Stowe was quick to say that she was seduced by ideas; stories were for her a vehicle through which to present those ideas to incite action. Twain was attracted to ideas when he could turn them into stories. She wanted to change the world, while he challenged the world by creating an alternative reality. After touring St. Paul’s Cathedral during a trip to London in 1872, Twain wrote in his notebook: “Expression—expression is the thing—in art. I do not care what it expresses, and I cannot tell, generally, but expression is what I worship, it is what I glory in, with all my impetuous nature.”

Although from the moment they meet, Jim depends on Huck for his life and freedom, in more ways than one Huck’s own freedom and life depend on Jim. This is not only because Jim looks after Huck and helps him find food and shelter but also because he is the first person to see Huck after his staged death, and so in one sense he resurrects him. Like the rest of us, Huck needs to be seen in order to exist. Later, he discovers that he needs to feel, to empathize with others, in order to become more fully himself. All through their adventures, Huck finds his own moral compass with the help of Jim. As soon as they meet under new circumstances, Jim is transformed from Miss Watson’s “nigger” to his best mate as they go from “he and I” to “we.”

With his resurrection, Huck’s hitherto hidden qualities come to the surface as he gradually transforms from Tom Sawyer’s second-in-command and Miss Watson’s reform project into a responsible individual, one who knows how to face danger, how to take care of himself and his mate. Their relationship proves the truth of Twain’s maxim that “Lincoln’s proclamation . . . not only set the black slaves free, but set the white man free also.”

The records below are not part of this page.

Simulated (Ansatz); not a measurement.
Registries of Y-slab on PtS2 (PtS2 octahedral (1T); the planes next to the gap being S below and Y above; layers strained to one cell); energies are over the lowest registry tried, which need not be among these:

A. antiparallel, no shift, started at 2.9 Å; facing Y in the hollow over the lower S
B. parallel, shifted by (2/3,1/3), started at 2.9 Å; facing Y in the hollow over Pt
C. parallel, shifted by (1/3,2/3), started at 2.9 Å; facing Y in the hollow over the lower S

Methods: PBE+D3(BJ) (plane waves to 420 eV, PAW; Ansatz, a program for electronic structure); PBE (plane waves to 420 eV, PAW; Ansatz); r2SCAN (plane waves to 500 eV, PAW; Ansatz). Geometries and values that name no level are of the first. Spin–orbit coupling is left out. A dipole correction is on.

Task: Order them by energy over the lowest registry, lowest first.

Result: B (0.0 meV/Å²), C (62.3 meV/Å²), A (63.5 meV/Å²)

Jim is the most orphaned character in the story, as his whole race has been abducted from its home and subjected to a permanent state of orphanhood—a fact that adds poignancy to his escape in search of the family he has been torn from. While living as Miss Watson’s slave, Jim has no identity of his own. He and Huck need to leave the territory ruled by oppressive conventions in order to become real to each other and true to themselves. In this new territory, for the first time Jim becomes a whole human being, a father and a husband, an individual with a heart and a past. Until he and Huck discovered each other, no white person had ever acknowledged that. Just as Jim resurrects Huck, Huck resurrects Jim.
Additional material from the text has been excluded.